“That means the embargo is already being implemented, step by step,” Robert Habeck, Germany’s economy minister, said on Monday.
The Russia-Ukraine War and the Global Economy
While oil is spoken of as a single commodity, there are many types with different characteristics, and refineries are often configured to run certain grades of crude. Switching away from Russian oil may involve costs if the fuel can even be found, analysts say.
Zsolt Hernadi, the head of MOL, a large Hungarian oil company, recently said it could require up to four years and $700 million to recalibrate his company’s refineries in the event of an embargo on Russian oil.
Analysts say an embargo could trigger a costly competition for alternative sources of oil.
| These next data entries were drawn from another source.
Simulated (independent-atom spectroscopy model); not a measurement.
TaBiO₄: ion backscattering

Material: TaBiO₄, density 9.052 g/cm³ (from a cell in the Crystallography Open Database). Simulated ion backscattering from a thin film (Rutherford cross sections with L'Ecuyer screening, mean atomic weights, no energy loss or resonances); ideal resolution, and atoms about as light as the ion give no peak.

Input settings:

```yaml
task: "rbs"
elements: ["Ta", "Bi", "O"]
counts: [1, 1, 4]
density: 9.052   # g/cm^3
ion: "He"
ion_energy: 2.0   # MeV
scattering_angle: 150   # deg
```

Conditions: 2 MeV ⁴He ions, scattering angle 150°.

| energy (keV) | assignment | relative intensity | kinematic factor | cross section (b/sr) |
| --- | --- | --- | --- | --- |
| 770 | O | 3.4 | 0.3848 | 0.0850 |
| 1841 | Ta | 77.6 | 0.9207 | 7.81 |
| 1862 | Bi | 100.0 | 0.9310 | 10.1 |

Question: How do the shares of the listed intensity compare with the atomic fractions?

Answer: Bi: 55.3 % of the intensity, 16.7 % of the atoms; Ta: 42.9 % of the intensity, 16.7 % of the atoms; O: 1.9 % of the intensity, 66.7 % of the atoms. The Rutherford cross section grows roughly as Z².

Viktor Katona, an oil expert at Kpler, which tracks energy flows, said that of the substitutes potentially available for Russian oil, only Saudi output was a good fit. So far the Saudis, who will lead an OPEC Plus meeting on Thursday, have shown little inclination to increase their output more than incrementally. Mr. Katona said Iranian oil might also work, but sanctions imposed by the United States continue to crimp Iran’s fuel sales. Oil from Venezuela, which is also crimped by sanctions, is often mentioned as a possible swap for Russian crude.
Strains are already showing up in the market for diesel, which is used by both ordinary drivers and truckers. Diesel is in short supply because European distributors are wary of buying refined products from Russia, which once supplied large volumes of the fuel to Europe. Diesel is selling for the equivalent of about $170 a barrel, well above the $107-a-barrel futures price of Brent crude, the international standard, and Mr. Katona expects the price to keep going up. At the pump, diesel prices in Britain are up more than 35 percent over the last 12 months, according to the RAC, a motorists’ club.
An embargo is “going to inflict tangible pain on the European refiner and, in consequence, on the European customer,” Mr. Katona said.